Fire and Rescue NSW to tap into predictive data models, machine learning

News
May 07, 20143 mins
Big DataGovernment IT

Fire and Rescue NSW is tapping into predictive data models and machine learning to better prepare its resources before emergency situations occur.

Speaking at a CeBIT conference in Sydney, the CIO of the safety organisation, Richard Host, said the response speed of emergency services can mean life or death for people. In order to improve the speed with which the organisation can deploy resources, Fire and Rescue NSW has been working on a system dubbed ‘Miinder’.

Miinder assesses every single property in the state in conjunction with the weather forecast and predictive data feeds to develop a model that shows where resources are likely to be needed in order to deal with an emergency, he said.

“We all know intuitively that the last day on school holidays there’s going to be an accident on the M1. We know intuitively that some kid in the school holidays is going to light a fire. But what if we could look at this systematically and in a far more intelligent way?” Host said.
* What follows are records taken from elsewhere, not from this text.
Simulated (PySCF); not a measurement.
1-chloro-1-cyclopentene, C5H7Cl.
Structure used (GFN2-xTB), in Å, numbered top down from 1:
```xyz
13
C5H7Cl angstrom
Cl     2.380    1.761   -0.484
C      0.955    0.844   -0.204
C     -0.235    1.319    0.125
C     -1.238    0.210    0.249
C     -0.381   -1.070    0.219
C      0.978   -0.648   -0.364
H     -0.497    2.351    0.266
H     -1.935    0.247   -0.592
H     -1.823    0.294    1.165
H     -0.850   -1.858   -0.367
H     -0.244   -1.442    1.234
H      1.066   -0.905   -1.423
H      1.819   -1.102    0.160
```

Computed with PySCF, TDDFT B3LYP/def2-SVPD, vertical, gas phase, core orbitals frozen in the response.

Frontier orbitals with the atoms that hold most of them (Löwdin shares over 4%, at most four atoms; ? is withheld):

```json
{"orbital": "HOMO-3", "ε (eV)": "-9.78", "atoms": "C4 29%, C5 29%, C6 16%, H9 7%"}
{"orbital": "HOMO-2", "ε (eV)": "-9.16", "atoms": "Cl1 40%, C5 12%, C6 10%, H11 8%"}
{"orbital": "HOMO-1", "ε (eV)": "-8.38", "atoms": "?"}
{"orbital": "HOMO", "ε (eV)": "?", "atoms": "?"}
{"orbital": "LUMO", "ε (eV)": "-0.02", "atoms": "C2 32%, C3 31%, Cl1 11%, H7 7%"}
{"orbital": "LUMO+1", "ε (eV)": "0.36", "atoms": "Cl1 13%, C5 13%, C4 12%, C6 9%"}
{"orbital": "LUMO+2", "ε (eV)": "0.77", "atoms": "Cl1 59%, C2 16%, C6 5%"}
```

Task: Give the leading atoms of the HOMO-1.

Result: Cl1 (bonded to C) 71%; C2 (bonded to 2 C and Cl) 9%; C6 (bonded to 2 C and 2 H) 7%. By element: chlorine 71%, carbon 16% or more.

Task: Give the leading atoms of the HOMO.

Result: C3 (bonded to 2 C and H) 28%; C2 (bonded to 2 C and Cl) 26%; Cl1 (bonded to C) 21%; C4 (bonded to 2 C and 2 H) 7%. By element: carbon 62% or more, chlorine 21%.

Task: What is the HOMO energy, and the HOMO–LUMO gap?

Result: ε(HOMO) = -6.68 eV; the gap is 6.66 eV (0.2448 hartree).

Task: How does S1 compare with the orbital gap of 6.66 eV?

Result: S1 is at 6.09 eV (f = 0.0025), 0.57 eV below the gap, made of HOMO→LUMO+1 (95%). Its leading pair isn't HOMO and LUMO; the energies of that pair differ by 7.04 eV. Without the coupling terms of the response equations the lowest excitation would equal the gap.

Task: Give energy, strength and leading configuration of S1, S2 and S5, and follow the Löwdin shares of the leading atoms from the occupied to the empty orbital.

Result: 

The project is currently in a proof of concept phase. The first iteration of Miinder will run complex algorithms over aerial photography to measure how close different types of vegetation are to houses and assess the risk of fire.

The CIO said he will look at integrating weather data into the heat map and adding features that allow a user to replay past incidents and model what might happen in the future.

Host will look at integrating other risks besides bushfires, and develop a mobile app that can score a house’s chance of suffering an incident out of 100. Users would be able to look at the score for entire streets, suburbs or cities.

Based on Miinder’s calculations on where incidents are most likely to occur, Fire and Rescue crews could be pre-emptively sent to specific locations during certain times of the day.

“By placing a crew there means the proximity to the crew brings the risk down; sending resources out in advance will reduce the overall risk,” Host says.

“And Miinder will go back and monitor; it will go back and say… ‘I really should have sent this crew, not this crew. If I sent that crew, I would have had the optimal outcome. I’m now changing my rule and I’m now going to use that in the future. So I’m going to start learning’.

“Also, it will, for the first time, show a real connection between the spend on resources and the consequence on safety for the community. For every extra million spent there, you will see through the formulas the outcome. So we can stop over engineering here and under engineering there.”

Fire and Rescue recently purchased SAP’s HANA in-memory database to support Miinder’s data crunching. “If you use it properly it will run up to 1000 times faster than a traditional database,” Host said.